A popular Mexican restaurant in Lillian went up in flames early Friday morning, March 15, 2019. Firefighters from across Baldwin County battled the blaze for nearly four hours, but weren’t able to save it. The restaurant was formerly known as Ponderosa Steak House and then most recently, under new management, Pirate’s Cantina Mexican Grill.

Flames filled the night sky as the fire at Pirate’s Cantina burned out of control. Video and pictures posted on social media by the Lillian and Elberta Volunteer Fire Departments showed just how intense the fire became. By daylight, there was little left. Timothy Lentz could only sit and look on as firefighters continued to put out hot spots left from the fire that destroyed much of his life’s work. Only a shell remained of the hand-built log cabin he spent nearly two decades building.

“It’s like part of me,” Lentz said. “I’m an old guy now. I was a pretty young guy. It took me eighteen years to build it. They told me I had the longest-running permit in the county and I guess I’m too old to even think about a rebuild.”

It was more than just a building that went up in smoke. It was also a landmark in the small town. Inside were countless artifacts and antiques collected over a lifetime. Throughout the morning, friends and patrons of the restaurant stopped by in disbelief.

“He had, I bet you a million dollars’ worth of antiques inside and he hadn’t got enough insurance to cover everything and so it’s just devastating,” said long-time Lillian resident, Harold McGehee.

“We just moved to Lillian a few years ago, but I’ve seen it. I’ve been in it a lot. I had my child’s birthday party there so I think it’s devastating to the community because it’s done very well,” added Crystal Bennett who’d just had dinner there the night before.

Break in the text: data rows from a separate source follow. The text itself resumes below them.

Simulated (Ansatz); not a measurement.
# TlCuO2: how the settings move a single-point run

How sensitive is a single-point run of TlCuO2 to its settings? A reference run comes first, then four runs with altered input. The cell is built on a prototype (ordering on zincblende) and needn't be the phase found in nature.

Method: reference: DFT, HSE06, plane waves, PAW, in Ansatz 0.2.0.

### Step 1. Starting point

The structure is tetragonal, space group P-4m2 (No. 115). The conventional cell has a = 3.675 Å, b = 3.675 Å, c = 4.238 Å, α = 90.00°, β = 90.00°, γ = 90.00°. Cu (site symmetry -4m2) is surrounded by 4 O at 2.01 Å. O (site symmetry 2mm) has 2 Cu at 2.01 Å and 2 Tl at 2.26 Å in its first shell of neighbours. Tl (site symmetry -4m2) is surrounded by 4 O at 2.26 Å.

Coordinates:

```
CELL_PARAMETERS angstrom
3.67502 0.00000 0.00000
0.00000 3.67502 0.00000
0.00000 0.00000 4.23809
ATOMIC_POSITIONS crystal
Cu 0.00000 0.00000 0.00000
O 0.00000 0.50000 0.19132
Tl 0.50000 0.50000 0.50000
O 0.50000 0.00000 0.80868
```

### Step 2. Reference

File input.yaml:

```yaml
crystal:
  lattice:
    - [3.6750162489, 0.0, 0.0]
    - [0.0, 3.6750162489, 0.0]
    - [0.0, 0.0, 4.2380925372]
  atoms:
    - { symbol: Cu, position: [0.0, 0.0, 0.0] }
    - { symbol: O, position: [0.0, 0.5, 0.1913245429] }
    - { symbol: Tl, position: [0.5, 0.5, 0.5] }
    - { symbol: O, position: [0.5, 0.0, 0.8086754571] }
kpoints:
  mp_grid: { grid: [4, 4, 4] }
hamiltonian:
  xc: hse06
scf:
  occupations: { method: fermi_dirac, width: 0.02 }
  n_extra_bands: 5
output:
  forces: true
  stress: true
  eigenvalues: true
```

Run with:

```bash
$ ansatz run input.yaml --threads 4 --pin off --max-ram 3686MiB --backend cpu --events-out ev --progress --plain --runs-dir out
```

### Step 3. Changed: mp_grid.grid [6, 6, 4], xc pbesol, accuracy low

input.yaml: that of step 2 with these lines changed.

This was the first time the newly-formed Baldwin County Fire Chief’s Tanker Task Force had been called to action. Pumper trucks responded from as far away ad Daphne to help put out the fire. Water was also siphoned from Perdido Bay at one point. Lillian Fire Chief, Jim Ellis said there were many challenges.

“Managing fifty people on scene, I’d say about sixteen tankers siphoning water from the bay and headed this way,” Ellis said.

Lentz holds out little hope he’ll be able to salvage anything after the fire. While indications are it started in the kitchen and spread, the cause is still under investigation.